My project is implement a interaction query for user to discover that data. Like we have a list of columns user can choose then user add to list and press view data. The current data store in Cassandra and we use Spark SQL to query from it.
The Data Flow is we have a raw log after be processed by Spark store into Cassandra. The data is time series with more than 20 columns and 4 metrics. Currently I tested because more than 20 dimensions into cluster keys so write to Cassandra is quite slow.
The idea here is load all data from Cassandra into Spark and cache it in memory. Provide a API to client and run query base on Spark Cache. But I don't know how to keep that cached data persist. I am try to use spark-job-server they have feature call share object. But not sure it works.
We can provide a cluster with more than 40 CPU cores and 100 GB RAM. We estimate data to query is about 100 GB.
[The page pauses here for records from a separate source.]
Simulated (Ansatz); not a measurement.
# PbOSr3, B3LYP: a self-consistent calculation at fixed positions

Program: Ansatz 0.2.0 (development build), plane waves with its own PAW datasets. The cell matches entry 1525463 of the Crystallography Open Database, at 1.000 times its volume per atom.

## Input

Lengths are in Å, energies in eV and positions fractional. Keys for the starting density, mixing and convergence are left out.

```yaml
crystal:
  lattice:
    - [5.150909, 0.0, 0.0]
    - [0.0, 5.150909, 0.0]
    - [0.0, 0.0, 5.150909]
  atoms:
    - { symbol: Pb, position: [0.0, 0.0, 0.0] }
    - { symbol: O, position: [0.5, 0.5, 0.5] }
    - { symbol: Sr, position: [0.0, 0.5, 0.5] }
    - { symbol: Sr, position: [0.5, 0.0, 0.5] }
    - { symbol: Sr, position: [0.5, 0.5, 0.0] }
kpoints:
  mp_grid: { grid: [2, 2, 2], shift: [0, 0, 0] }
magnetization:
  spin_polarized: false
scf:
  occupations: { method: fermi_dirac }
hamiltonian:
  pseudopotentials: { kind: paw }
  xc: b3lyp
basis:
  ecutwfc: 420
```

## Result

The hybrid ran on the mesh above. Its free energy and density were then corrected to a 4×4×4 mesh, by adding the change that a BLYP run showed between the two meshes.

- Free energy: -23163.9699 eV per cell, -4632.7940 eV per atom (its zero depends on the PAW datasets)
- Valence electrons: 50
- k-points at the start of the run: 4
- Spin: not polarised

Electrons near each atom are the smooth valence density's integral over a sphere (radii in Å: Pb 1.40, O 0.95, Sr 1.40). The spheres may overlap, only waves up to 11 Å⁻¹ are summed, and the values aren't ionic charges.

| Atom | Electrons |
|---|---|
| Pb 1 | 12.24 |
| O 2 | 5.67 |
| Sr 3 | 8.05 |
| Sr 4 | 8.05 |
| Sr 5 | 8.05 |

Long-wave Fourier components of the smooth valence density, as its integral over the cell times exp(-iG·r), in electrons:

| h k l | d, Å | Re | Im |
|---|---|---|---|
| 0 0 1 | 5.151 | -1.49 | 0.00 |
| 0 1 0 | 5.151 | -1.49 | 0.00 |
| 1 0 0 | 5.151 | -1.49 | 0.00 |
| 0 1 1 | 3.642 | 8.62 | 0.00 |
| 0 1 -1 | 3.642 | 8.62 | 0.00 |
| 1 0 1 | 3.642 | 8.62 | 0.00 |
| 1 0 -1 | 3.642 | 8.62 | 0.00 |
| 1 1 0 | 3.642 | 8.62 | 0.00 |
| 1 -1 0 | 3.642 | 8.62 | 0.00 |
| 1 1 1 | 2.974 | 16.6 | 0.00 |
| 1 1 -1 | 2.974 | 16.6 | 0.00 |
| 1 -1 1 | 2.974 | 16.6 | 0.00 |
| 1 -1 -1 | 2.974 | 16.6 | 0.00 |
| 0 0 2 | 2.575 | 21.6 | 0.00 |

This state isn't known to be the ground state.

What I have already tried:
- Try to store in Alluxio and load to Spark from that but the time to load is slow because when it load 4GB data Spark need to do 2 things first is read from Alluxio take more than 1 minutes and then store into disk (Spark Shuffle) cost more than 2 or 3 minutes. That mean is over the time we target under 1 minute. We tested 1 job in 8 CPU cores.
- Try to store in MemSQL but kind of costly. 1 days it cost 2GB RAM. Not sure the speed is keeping good when we scale.
- Try to use Cassandra but Cassandra does not support GROUP BY.
So, what I really want to know is my direction is right or not? What I can change to archive the goal (query like MySQL with a lot of group by, SUM, ORDER BY) return to client by a API.